An example of deindividuation in business
“The customer is always right.”
We’ve all heard that line before in business and marketing.
It means that if your product or service is bad, they won’t buy it, so it’s worth trying to make customers happy to secure the sale. Meeting their needs and expectations is your job.
Customers know this and some are likely to take advantage. Leveraging the power of public shame, aggression, and outrage to get what they want.
A free meal.
A discount.
A refund and apology.
It’s a display of power.
This is, in part, due to the fact that we now live in a connected, anonymous world — with screen names, instant and unlimited user profiles, free review accounts, and unverifiable voices at the end of the telephone.
Previously a complaint had to be said in person, between the business owner and the unhappy customer. Perhaps they lived in the same community. Perhaps they were friends or friends of friends.
Now that businesses are global, we’ve lost that in-person connection between you (as a business owner) and your customer.
How many times, without working there yourself, have you seen a person acting aggressively in a store? Not many, right?
Now, how many times have you seen a negative interaction instigated online towards a company or brand? A lot.
We’ve dehumanised the purchase process and empowered bad behaviour with rewards through fear.
Don’t believe me? Ask to see the manager in a restaurant because of your subjective opinion of a “terrible meal” and see how quickly a free dessert hits your table.
It doesn’t matter that you could be wrong and every other customer that night sang your praises. The cost of a customer leaving unhappy could manifest in:
Outrage on social media.
Negative reviews that influence customers not to go there.
Corporate complaints that could result in disciplinary action.
As businesses, we’ve opened ourselves up to the mob — literally.
Where Could the Customer Be Wrong?
If you’ve ever worked in customer service, you know that practising patience with loud, demanding, abusive, arrogant customers, is essentially entering a zen-like, meditative state.
Not all customers are wrong, but not all customers are right either.
The issue is that a certain number of customers of any business will go from zero to 60 and become completely unreasonable. Reaching all-new levels of rage over what seems like trivial problems.
In my ten years of B2C interactions, a small number of unjustifiably outraged customers can be broken down into these three key areas:
User error. They aren’t using the product or service correctly. They haven’t followed the user instructions or after accidentally missing your last email, they’ve decided it’s your fault.
Financial difficulty. This is where the buyer immediately wants a refund, but the product or service isn’t faulty and holds up to the features and benefits advertised. Once this is pointed out, it often ends with the explanation of their outrage being that they need the money for something else now. Aggression and outrage was their weapon to get it.
Unrealistic expectations. What they expected to receive was far and above what you said you were selling and for the price you were selling it for. It doesn’t matter that 99.9% of customers were happy. This 0.1% viewed the product offering through a distorted lens of their own making, without limitations, and were subsequently enraged. Now that’s your fault and you’ve “ripped them off.”

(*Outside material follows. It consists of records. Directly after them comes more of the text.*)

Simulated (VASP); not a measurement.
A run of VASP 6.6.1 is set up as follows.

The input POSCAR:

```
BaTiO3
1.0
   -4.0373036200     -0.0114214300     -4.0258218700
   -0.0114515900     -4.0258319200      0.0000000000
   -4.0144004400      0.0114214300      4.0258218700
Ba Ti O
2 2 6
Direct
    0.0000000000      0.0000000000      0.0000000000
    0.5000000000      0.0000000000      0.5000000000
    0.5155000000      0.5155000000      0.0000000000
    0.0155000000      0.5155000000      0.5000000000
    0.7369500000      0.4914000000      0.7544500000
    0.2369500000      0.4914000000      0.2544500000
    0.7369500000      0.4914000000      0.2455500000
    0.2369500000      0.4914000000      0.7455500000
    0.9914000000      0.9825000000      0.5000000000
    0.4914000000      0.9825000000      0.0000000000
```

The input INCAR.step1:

Of course, there are justifiable complaints about bad products, broken items, incomplete services, etc — but this isn’t about those cases. Only the unjustified ones.
Why Do They Think They Can Act As They Do?
Witnessing this outrage, you start to question the boundaries of human behaviour. Some of the most sadistic, disgusting things are said to you as a representative of a company.
You can’t help but think:
“How can a person treat another person that way over bread?”
“Are they really that mad over an expired gift card, that they want me to lose my livelihood?”
“Should I really ‘go and die’ because their internet is experiencing an outage?”
There’s a psychological theory that explains this behaviour called deindividuation.
Deindividuation is a phenomenon in which people engage in seemingly impulsive, deviant, and sometimes violent acts in situations in which they believe they cannot be personally identified. Groups, crowds, and especially on the internet.
It’s the same phenomenon that explains the riots and looting occurring in the United States right now. A woman is facing “attempted murder” for throwing a Molotov cocktail at a police van during a protest.
She’s probably never broken a law in her life, but got caught up in the anonymity and chaos that surrounded her. She probably thought she’d never be identified and blame would fall on the group and not her as an individual.
This is deindividuation at play.
I was first introduced to this idea when psychological illusionist Derren Brown hosted a TV special called The Experiments.
He had an audience wear masks and vote on how they’d like a stranger’s night to unfold on screen. Time after time, when given anonymity, they chose the negative option and revelled in the man’s discomfort and displeasure. Laughing as he got incorrectly accused of sexual assault and had his personal property smashed with a baseball bat.
The show ended with that same man apparently being hit by a car (accidentally), as a result of their choices. It was all fun and games until someone lost their life.
Despite having the opportunity to give this stranger a pleasurable experience, they chose the pain each and every time — because it wasn’t them as individuals, it was them moving with the mob. Their personal responsibility was diminished and they absolved themselves of any individual blame.
Social media suffers from this same issue. Theorists typically attribute such behaviour to the physical anonymity afforded by computer-mediated communication.
The lack of personal consequences and identification rewards good people for bad behaviour. They can inflict pain but never face the repercussions. Reinforcing this way of getting attention.
How to Reduce the Impact of Deindividuation on Your Business
Usually, misplaced outrage from customers is a reaction to their feelings — feelings and thoughts that they don’t feel you’ll listen to, or absorb fully.
People want to be heard.
Often, the best way to get a big corporation to listen is outrage and aggression. So that’s the route customers feel they need to take.
Your goal should be to individualise customers. Make them feel connected on a human-to-human level. Learn their names and use them. Reach out personally.
Don’t hide behind a faceless screen name on a support account with countless staff sharing the responsibility. Give them your name, your real name. Tell them about yourself and how their comments affected you as a person.
It’s about taking ownership. Show it, take control, and connect with them, person-to-person. Your customers will be happy that they’re finally heard.
Although I can’t do this all of the time, I personally call inexplicably aggressive customers whose anger is misplaced — and you better believe their anger subsides within seconds of picking up the phone. Sometimes, we become friends.
It’s not about who’s right, it’s about giving someone the time to express themselves and their thoughts. They thank me for my time and for letting them be heard and often apologise for their behaviour if it came across as a personal attack.
As soon as you put the human-to-human connection back into the buyer and business relationship, they realise they’re dealing with another person, just like them, and their frustration dissipates.
So whether you run a business or just work at a business, your goal should be to see people as individuals with certain needs and views. Not as a group that you just need to “deal” with.
The customer isn’t always right, but fighting fire with fire won’t help either.
When taking this slower, individualised approach, you’ll often find that your loudest detractors become your loudest brand advocates.
Great customer service is great marketing because it ensures customers publicly defend any mistakes you will make, knowing that you’re more than a company — you’re human.